Special Branch akin to deep-state apparatus, forum told

Chan Kok Leong

UKM Associate Professor Dr Kartini Aboo Talib says one way of gaining a deeper understanding of the deep state's impact is to interview retired civil servants and former political detainees. – The Malaysian Insight pic by Afif Abd Halim, August 2, 2019.

MORE studies on the impact of the deep state in Malaysia are needed, said an academic today.

“While it’s acknowledged that the British had created a special force – which later became Royal Malaysia Police’s Special Branch – to fight the communists, there exist other forms of the deep state, too,” Universiti Kebangsaan Malaysia (UKM) Associate Professor Dr Kartini Aboo Talib told a forum in Bangi.

“These other deep-state entities could come from established business empires, the civil service or other forms of institutionalised groups.”

To better understand the impact of the deep state, said the Institute of Ethnic Studies (Kita) academic, researchers must conduct further studies.

“One way to do this is to interview retired civil servants and former political detainees.”

Kartini was one of the three panellists at the UKM forum titled “Political Analysis in Malaysia: Between Academia and Mainstream”. The other two were Kita founder Associate Professor Dr Shamsul Amri Baharuddin and Universiti Sains Malaysia Professor Dr Sivamurugan Pandian.
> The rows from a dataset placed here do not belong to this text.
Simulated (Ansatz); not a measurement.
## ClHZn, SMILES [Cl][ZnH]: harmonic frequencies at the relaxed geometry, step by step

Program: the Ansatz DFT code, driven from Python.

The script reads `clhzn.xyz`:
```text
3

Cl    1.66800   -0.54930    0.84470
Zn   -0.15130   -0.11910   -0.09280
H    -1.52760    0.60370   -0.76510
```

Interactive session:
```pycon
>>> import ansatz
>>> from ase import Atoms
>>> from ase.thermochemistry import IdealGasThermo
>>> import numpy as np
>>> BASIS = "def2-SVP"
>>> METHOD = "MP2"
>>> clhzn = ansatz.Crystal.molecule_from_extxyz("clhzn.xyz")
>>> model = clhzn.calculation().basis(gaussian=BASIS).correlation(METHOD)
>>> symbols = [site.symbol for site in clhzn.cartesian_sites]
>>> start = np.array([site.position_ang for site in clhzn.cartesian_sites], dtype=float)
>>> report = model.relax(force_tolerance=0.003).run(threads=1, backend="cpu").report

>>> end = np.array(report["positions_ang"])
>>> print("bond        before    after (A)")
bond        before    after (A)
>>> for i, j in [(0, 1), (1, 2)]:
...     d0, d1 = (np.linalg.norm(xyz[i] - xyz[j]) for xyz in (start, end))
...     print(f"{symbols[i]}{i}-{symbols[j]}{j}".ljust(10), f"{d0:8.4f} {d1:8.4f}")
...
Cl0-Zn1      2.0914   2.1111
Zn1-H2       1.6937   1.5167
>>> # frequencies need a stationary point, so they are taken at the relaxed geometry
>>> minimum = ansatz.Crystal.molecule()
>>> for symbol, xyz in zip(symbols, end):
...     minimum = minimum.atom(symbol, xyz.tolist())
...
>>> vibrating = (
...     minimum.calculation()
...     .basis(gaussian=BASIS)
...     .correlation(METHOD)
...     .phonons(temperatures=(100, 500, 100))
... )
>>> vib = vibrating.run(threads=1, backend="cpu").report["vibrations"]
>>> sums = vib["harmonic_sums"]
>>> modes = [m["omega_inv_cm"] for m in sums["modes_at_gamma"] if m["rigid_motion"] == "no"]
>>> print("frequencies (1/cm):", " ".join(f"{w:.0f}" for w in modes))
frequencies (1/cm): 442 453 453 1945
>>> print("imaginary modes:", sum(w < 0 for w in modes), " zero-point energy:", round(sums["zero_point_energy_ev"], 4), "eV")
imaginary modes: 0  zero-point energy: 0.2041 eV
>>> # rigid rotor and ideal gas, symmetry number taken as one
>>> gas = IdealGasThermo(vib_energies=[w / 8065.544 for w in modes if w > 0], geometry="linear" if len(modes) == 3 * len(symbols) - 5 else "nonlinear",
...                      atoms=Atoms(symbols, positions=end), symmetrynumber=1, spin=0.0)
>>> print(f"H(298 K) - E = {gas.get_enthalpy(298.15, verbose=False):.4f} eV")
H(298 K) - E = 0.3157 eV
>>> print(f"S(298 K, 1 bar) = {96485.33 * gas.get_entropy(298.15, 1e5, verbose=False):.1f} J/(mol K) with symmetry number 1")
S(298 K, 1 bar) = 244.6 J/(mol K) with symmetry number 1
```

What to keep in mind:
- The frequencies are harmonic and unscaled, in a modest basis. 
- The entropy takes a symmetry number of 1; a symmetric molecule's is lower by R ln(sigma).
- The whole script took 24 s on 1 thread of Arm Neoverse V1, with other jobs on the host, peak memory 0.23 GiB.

Kartini said police’s Special Branch is akin to a deep-state apparatus.

Although the unit was initially established to battle the communist insurgency, she said, it was later used as a tool to keep politicians in check.

“Special Branch was used by the state in the 1980s and controlled the state from within, with the Internal Security Act.”

Quoting activist Kua Kia Soong, she said Prime Minister Dr Mahathir Mohamad had used Special Branch to his advantage by having special files on cabinet members.

“Should Malaysia continue to be tossed and turned by the deep state, like in Op Lalang (in 1987), or as said by Foreign Minister Saifuddin Abdullah on the failure (to accede to) the Rome Statute?” – August 2, 2019.